Niall Harbison is the Co-Founder of Simply Zesty, Ireland's leading social media agency which has grown to 27 employees within 2 years and has a large range of large international clients including Vodafone, Sony and Universal Music. The company blog shares social media tips, news and case studies from around the world. You can find him on Twitter @niallharbison

1. If you were building the ideal social media team for a company, what roles would you include, as “must haves”.

As social media is a relatively new discipline there is nobody who is going to have 5+ years experience so you are really going to have to look for people who have a strong background in a relevant field (customer service, marketing etc) and who also have a couple of years recent experience in social media. If somebody tries to tell you they are an expert and they know all there is to know about social media they are lying as the business evolves so fast that is just not possible. I'd always look for somebody who is social and understands people coupled with a strong focus on being able to understand data and analytics.

2. With social media being relatively new, it’s not something most people would have studied. What do you feel companies should look for in people who are looking to join their social media team?

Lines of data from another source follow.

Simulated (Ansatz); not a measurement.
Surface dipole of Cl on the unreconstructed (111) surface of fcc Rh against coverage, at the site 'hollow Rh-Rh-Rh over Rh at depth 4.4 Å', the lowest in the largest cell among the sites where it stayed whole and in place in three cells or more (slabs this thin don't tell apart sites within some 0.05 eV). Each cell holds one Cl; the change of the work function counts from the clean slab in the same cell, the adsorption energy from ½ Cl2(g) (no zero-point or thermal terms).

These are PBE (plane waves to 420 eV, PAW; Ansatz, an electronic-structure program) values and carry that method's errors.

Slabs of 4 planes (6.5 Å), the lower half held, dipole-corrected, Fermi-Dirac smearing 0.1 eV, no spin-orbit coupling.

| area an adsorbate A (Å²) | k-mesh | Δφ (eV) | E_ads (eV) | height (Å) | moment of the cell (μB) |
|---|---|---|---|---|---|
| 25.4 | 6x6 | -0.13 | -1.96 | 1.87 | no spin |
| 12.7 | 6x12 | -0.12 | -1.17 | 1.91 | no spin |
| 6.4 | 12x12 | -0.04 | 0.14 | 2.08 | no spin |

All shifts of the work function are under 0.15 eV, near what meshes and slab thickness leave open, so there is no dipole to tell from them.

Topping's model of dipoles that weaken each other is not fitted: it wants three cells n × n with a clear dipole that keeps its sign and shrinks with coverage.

Without generalizing it tends to be younger people who understand social media the best. Graduates leaving college now have been immersed in tools like Twitter, Facebook and Youtube for the last 4 years socially so the jump to using them at an enterprise level is not that huge. You are going to have to shape people in your team to fit in with the way you use social media as there is no set formula so most of all I'd be looking for somebody who can adapt and who is flexible.

3. Do you feel the hiring process for social media roles needs to differ in any way from other disciplines?

It probably does yes and one of the first and most obvious steps would be to look at a possible employee's own social media profiles. It's amazing how many people say they are experts in social media yet they are not even active themselves.

4. Should companies look to hire externally candidates who already possess social media experience or look to transition people internally who may have better knowledge of the brand?

A mixture of both would be best. Many companies have a wealth of social media talent internally and people who are passionate about the discipline but most companies ignore them looking for some sort of special candidate externally that might not exist. There may however be a need to bring in some specialists for particular disciplines

5. Are there any words, tips or advice you can provide for companies who are trying to understand how best to build their all star social media team?

Find young people who are passionate about social media themselves. Check their own social media profiles to see how active they are and ask them how them are going to measure their results and provide real value to the business on the bottom line.